Congratulations, your CV has got you the interview.
Next comes the more challenging part. What do you prepare for the interview itself?
Of course, there’s the “which outfit” and “what route” questions to answer but they are the simpler ones.
The harder aspects of preparation are research on the organisation, the interviewer and the role itself as well as discovering if the culture is a good fit with your own values.
You will need to use as many alternative resources from different sources to discover as much information as you can to be fully prepared for the interview.

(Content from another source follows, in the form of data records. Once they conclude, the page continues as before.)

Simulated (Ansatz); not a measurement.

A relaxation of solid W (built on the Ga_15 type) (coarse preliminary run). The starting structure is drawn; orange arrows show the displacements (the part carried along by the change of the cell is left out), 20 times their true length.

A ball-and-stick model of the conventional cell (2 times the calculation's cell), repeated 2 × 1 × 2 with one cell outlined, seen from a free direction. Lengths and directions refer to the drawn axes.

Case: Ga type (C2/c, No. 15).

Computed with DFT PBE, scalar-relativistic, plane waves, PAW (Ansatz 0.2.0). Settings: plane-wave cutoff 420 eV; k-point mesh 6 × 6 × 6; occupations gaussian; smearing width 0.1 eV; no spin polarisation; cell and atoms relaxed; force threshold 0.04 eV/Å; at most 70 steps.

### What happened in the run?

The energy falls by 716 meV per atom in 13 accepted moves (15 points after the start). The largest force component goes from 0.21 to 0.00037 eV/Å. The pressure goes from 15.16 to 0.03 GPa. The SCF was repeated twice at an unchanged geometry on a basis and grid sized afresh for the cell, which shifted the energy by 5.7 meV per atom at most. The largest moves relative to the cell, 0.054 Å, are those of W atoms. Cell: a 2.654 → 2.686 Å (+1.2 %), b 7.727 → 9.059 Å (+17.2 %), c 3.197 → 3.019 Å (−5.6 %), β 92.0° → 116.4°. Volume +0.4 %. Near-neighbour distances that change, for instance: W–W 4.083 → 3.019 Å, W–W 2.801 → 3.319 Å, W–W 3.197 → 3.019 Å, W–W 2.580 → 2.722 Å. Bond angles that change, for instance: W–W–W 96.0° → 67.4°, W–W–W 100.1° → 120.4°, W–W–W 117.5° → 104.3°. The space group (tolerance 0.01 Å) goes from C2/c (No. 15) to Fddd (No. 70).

Company website. This must be the first port of call. A good company website will have a wide range of information for you to read and inwardly digest. Be mindful about values, mission statements and corporate aims and objectives. You can find out about the history of the company, the services on offer and the clients they serve or work with. There may well also be information on the Board of Directors and Senior Managers, to allow you to understand their backgrounds too.
Social media: Facebook, Google+ Twitter and Instagram AN|D Google, Google News and Google alerts. Search for the organisation on social media, set up alerts and find out information that may not be accessible in other places. You can ‘like’ and ‘follow’ them, join their pages and take a strong interest in any current developments. All great material for your interview.
LinkedIn is another great place to research the company. Once you have identified the company’s page, start to look at key decision makers and any connections you may have. If you are lucky you might find the profile of the hiring manager or interviewer and you can have an understanding of their career path and interests. The LinkedIn company page may also throw up some statistics about vacancies, promotions and new appointments.
Glassdoor is a very useful job site which not only has vacancies but also has company information, reviews from employees and salary bands. Some of the data includes sample interview questions that candidates were asked which will help you with your own preparation.
Your network. Most importantly don’t forget your personal connections and ask around if anyone can give you some updated or insider information to help you at interview.
And then, of course, it’s a matter of preparing answers to the questions the interviewer is going to give you regarding your role. But that’s another interview article!